June 21 2007, 00:13:46 UTC 4 years ago
Haha, yeah, I don't know what I was thinking. Rest assured that I myself had constant crippling doubts about whether or not I could finish this story -- which is ironic because I seriously could not stop writing. Thank you so much for struggling through the behemoth, and for the kind words ♥
June 21 2007, 01:45:33 UTC 4 years ago
They knew each other for little less than a year and you made it feel like a lifetime. And the conversations Axel had with Larxene and Xigbar and oh god Axel ;_;!
My mind is blown quite fantastically- I'm having trouble forming coherent thoughts if you couldn't tell and I'm writing this in a europhic frenzy that borders on post-orgasmic.
Mai ♥_♥
Oh dear lord. Sweet, fantastical lord.
Oh.
Just... *------------------*
Adfjwoeajriawo I'm stopping now or else this is going to reach PAGES of me just uttering nonsensical things.
God.
June 21 2007, 03:17:34 UTC 4 years ago
You know what I discovered in the course of writing this story? That if you prefix any remotely romantic noun with man- (i.e, man-love, man-crush, man-wife, man-porn), you get instant gayness and hilarity. This is deep for me XD
I'm not sure how on or off my characterizations might be since I don't have a very good read on this fandom just yet, but I know this is how I would want to remember them. Yeah. Because, you know, Axel.

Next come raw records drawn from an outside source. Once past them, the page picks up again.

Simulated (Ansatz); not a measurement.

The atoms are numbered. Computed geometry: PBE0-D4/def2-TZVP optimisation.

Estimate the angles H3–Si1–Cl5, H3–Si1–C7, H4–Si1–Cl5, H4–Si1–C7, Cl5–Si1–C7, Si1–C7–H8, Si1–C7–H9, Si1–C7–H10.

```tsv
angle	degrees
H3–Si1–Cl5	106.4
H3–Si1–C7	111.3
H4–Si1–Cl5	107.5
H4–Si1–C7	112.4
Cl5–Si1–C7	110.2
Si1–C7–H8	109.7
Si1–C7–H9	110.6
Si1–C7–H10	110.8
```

I'll be quiet now *hugs you in a corner*
4 years ago
June 21 2007, 01:56:26 UTC 4 years ago
i really enjoyed the whole rise and fall of the story line, the way each part pulled different emotions from me. captivating, funny, titillating, poignant and by the end heartbreaking, i was thoroughly entraced by it all. you have a wonderful voice for storytelling and i kept finding myself getting distracted by the way your words merged and joined, having to go back and re-read to get actually get a grasp of the content.
i know this canon only superficially, but you did a fantastic job in keeping it understandable to non-KH readers.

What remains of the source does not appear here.